Remember that guy back a few election cycles ago?
That dude with the wild sideburns and ‘stash….remember now?
Good for that has nothing to do with this post.
My regulars know that I like history and try to find unusual evets that your history teacher never had time or inclination to tell you about.
Today it is the “anti-rent movement”……..
In 1839, around the time of the Dorr Rebellion in Rhode Island, the Anti-Renter movement started in New York. It was a protest against the patroonship system, which went back to the l600s when the Dutch ruled New York, a system where a few families, intricately intermarried, controlled the destinies of three hundred thousand people and ruled in almost kingly splendour near two million acres of land while the tenants paid taxes and rents.

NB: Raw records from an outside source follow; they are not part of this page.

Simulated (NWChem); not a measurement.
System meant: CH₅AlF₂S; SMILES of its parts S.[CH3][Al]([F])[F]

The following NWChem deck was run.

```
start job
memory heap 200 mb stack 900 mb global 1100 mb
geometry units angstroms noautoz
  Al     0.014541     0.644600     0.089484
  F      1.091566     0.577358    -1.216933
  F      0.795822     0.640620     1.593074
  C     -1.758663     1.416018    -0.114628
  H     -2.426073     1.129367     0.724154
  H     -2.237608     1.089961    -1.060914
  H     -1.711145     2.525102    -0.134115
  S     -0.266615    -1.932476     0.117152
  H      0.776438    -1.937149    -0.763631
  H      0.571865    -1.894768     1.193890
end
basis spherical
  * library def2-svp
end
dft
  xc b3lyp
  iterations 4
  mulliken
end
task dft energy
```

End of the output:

By the summer of 1839, the tenants were holding their first mass meeting. The economic crisis of 1837 had filled the area with unemployed seeking land, on top of the layoffs accompanying the completion of the Erie Canal, after the first wave of railroad building ended. That summer the tenants resolved: “We will take up the ball of the Revolution where our fathers stopped it and roll it to the final consummation of freedom and independence of the masses.” Thus, thousands of farmers in Rensselaer country were organised into Anti-Rent associations to prevent the landlords from evicting. They agreed on calico Indian costumes, symbol of the Boston Tea Party and recalling original ownership of the soil. The tin horn represented an Indian call to arms. Soon 10,000 men were trained and ready. Sheriffs and deputy sheriffs trying to serve writs on farmers were surrounded by calico-clad riders who had been summoned by tin horns sounding in the countryside—then tarred and feathered.
Petitions for an anti-rent bill, signed by 25,000 tenants, were put before the legislature in 1845. The bill was defeated. A kind of guerrilla war resumed in the country, between bands of “Indians” and sheriffs’ posses. Boughton was kept in jail seven months, four and a half months of that in heavy irons, before being released on bail. Fourth of July meetings in 1845 attended by thousands of farmers pledged continued resistance.
The power of the law thus crushed the Anti-Rent Movement. It was intended to make clear that farmers could not win by fighting—that they most confine their efforts to voting, to acceptable methods of reform. In 1845, the Anti-Renters elected fourteen members to the state legislature. Governor Silas Wright asked the legislature to give relief to the tenants and end the feudal system in the Hudson Valley. Proposals to break up the huge estates on the death of the owners were defeated, but the legislature voted to make illegal the selling of tenant property for non-payment of rent. A constitutional convention that year outlawed new feudal leases.
The next governor, elected in 1846 with Anti-Rent support, had promised to pardon the Anti-Rent prisoners, and he did. Throngs of farmers greeted them on their release. Court decisions in the 1850s began to limit the worst features of the manorial system, without changing the fundamentals of landlord-tenant relations.
Howard Zinn has taken a better look into this “movement”……
Howard Zinn’s short history of the Anti-Renter movement against the patroonship system, created in the 1660s when the Dutch ruled New York.
The rich had vast land holdings and the tenants paid taxes and rents. The movement grew to 10,000 men and was finally put down by a cavalry unit of 3,000 who came up from New York City.
In 1839, around the time of the Dorr Rebellion in Rhode Island, when a deputy arrived in the farming area of in the Hudson Valley near Albany, New York, with writs demanding the rent, farmers suddenly appeared, assembled by the blowing of tin horns. They seized his writs and burned them.